While AI computing drives significant energy use and carbon impact, its waste heat can be recovered through advanced liquid-cooling and district energy systems.
Crunching the data for artificial intelligence (AI) computations requires a massive amount of energy consumption by high-performance computing facilities. This results in a hefty carbon footprint. Leveraging a byproduct of such facilities, however, can lead to synergistic energy use and improved sustainability.
The potential begins with the cooling needs of AI computational equipment, for which standard air cooling has become ill-suited due to ever-increasing high-density power demands. Taking its place are liquid cooling technologies such as immersion and direct-to-chip. These high-performance cooling systems generate significant waste heat. On certain campuses this waste heat can be recovered and pushed into district energy systems to heat neighboring facilities — greatly supporting overall sustainability and greenhouse gas reduction goals.
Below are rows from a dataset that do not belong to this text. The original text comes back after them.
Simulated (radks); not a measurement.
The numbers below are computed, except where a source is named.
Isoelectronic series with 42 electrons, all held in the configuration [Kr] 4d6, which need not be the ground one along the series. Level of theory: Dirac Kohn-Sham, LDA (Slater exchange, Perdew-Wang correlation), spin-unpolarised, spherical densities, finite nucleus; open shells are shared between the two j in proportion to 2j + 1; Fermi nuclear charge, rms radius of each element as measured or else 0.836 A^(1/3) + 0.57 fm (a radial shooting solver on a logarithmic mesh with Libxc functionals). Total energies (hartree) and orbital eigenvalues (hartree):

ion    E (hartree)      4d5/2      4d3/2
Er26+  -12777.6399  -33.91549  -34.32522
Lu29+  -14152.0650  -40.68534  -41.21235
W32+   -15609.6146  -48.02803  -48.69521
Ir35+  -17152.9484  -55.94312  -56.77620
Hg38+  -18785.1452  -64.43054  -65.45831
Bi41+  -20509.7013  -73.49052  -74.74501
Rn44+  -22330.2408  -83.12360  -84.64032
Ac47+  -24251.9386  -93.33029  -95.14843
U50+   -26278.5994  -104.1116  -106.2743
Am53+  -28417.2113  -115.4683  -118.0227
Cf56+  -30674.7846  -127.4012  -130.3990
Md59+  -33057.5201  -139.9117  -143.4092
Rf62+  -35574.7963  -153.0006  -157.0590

Such heat recovery could be in the form of direct heat into the existing campus heating distribution or it could be the catalyst for the deployment of a modern fifth-generation district system that uses heat pumps and distributed source/sinks.
For example, a site plan reflects phase one of a higher education campus energy reuse project. Excess energy from the high performance computing facility (shown as No. 1) is delivered via buried chilled water infrastructure (No. 2) to the chilled water return (No. 3) within the central utility plant (No. 4). The energy is then distributed in the form of direct heat via the existing campus heating distribution or via a modern fifth-generation district system that uses heat pumps and distributed source/sinks.
Such a strategy also can be applied to private sector data centers, private research and development centers, as well as healthcare and federal institution campuses that have a high-performance computing facility. Even institutions without high-performance data centers are considering upgrading to AI computing and leveraging the excess energy to aid their long-term sustainability initiatives.
Beyond investigating the potential for synergistic energy use, engineers advising clients on an AI computing facility should also:
- Confirm that utility electrical service capacity is or will be available to the building for both Day 1 and for future growth.
- Ensure that a large portion of the programmed space is committed to generators, chillers, uninterruptible power supplies, switchgear, etc., to meet the needs of the high density of computations and the high overall capacity.
- Determine the number of redundant components and pathways needed within the data center.
- Specify high-density cooling — typically direct-liquid cooling and rack-specific cooling like rear door coolers — to adequately cool high rack densities that can push beyond 100 kilowatts/rack.
- Fine-tune system selection to ensure power use effectiveness, water use effectiveness and other sustainability goals are achieved.
- Provide the facility with the flexibility to respond to the ever-changing landscape of the computing world, where AI is still in its infancy.
As AI computing becomes increasingly central to mission-critical operations, leveraging its thermal byproduct offers a rare opportunity to turn a traditionally wasted output into a valuable campus asset — supporting energy efficiency, resilience and long-term carbon reduction.